The Whole Megillah is proud to feature monthly interviews with members of the Association of Jewish Libraries in our Librarian’s Notebook. Any writer of Jewish-themed children’s books needs to become familiar with this organization and its librarians. For May 2010, we’re proud to post an interview with Barbara Bietz, incoming chair of the Sydney Taylor Book Award Committee and author of the blog, Jewish Books for Children.
The Whole Megillah (TWM): What do you see as the role of Jewish-themed literature in the lives of children, both Jewish and non-Jewish?
BB: I believe in the power of books to educate, enlighten and entertain. Children seek stories that help them make sense of the world around them. For Jewish children, it is important to have books about the holidays they celebrate and the values they learn in their own families. The gift of reading allows children to celebrate their own background, and also learn about others whose religion or culture differs from their own. A positive Jewish book can offer non-Jewish children an introduction to Judaism and Jewish life. Through stories, children gain a better understanding of themselves and others. Books can build bridges.
TWM: Which books do you think have made the most significant contribution to Jewish-themed literature, and why?
BB: In my opinion, the All-of-a-Kind Family series by Sydney Taylor set the standard for Jewish children’s literature. There is no doubt that reading about this Jewish family on the Lower East Side helped to shape my Jewish identity as a child. These books are also read and loved by non-Jewish children. Like all classics, the All-of-a-Kind Family books stand the test of time and are as relevant today as they were decades ago.
TWM: How has the audience for Jewish-themed literature changed in the last ten years?
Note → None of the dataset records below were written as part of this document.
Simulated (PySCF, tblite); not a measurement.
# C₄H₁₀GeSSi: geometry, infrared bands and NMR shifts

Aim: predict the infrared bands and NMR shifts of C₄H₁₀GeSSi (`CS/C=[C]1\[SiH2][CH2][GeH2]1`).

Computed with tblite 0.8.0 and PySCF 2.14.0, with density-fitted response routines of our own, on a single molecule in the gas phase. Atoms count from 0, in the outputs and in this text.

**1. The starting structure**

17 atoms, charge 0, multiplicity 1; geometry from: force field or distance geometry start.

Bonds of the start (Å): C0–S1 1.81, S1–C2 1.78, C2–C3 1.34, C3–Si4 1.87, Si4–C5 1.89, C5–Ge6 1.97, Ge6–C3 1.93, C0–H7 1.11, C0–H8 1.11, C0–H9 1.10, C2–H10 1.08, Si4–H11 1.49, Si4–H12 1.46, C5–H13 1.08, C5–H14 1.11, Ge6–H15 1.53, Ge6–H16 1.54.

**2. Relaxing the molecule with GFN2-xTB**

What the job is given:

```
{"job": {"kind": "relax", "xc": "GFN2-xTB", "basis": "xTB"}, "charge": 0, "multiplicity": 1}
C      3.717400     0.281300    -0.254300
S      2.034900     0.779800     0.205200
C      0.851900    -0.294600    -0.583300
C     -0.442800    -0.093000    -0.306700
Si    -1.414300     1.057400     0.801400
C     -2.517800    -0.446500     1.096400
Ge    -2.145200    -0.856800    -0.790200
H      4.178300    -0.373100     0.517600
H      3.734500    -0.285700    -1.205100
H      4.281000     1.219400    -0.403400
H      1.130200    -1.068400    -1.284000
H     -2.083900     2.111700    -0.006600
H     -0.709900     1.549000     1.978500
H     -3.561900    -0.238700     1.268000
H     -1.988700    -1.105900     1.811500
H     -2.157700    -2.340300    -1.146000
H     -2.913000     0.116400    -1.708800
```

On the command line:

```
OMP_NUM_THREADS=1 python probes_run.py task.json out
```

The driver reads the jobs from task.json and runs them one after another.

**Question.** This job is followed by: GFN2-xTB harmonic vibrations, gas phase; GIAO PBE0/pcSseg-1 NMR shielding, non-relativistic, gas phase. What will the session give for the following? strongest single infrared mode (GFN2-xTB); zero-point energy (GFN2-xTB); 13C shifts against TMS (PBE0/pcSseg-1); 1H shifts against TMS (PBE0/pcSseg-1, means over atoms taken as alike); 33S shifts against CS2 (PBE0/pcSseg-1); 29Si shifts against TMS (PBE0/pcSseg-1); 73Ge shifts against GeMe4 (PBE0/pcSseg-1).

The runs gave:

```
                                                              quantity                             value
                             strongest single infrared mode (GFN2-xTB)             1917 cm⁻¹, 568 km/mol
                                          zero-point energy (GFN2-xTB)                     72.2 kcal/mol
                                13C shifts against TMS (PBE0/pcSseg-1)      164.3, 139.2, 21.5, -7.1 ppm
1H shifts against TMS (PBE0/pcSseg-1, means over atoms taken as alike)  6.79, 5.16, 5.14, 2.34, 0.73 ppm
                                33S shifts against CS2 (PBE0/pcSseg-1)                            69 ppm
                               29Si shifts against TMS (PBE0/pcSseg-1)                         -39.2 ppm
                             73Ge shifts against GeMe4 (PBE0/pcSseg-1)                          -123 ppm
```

BB: I don’t have any specific data here, but my instincts tell me that with the growing number of Jewish books available, readers have become more diverse. There is also a broader range of books available—from specifically Jewish books about holidays and Jewish life to novels with Jewish main characters. A good story will appeal to children of all backgrounds.
TWM: What do you see as the greatest opportunities for writers of Jewish-themed fiction and nonfiction for young readers?
BB: It is nearly impossible to pinpoint what trends there may be in children’s publishing. As a reviewer, I am drawn to books that elicit a visceral response. My advice would be to write the story that compels you—that speaks to your heart. Do your homework. There is no substitute for impeccable research, interesting characters, and well-crafted stories. For new writers, join a critique group and make sure your manuscript is well edited.
Thank you, Barbara, for sharing your views with The Whole Megillah readers. We look forward to hearing from you again later this year about the Sydney Taylor Book Awards.
I’m one of those non-Jewish people who loved All of a Kind Family as a child.
give a cunnhehara Joyce
For those of you who may not be familiar with this Yiddish phrase, it’s to ward off the evil eye.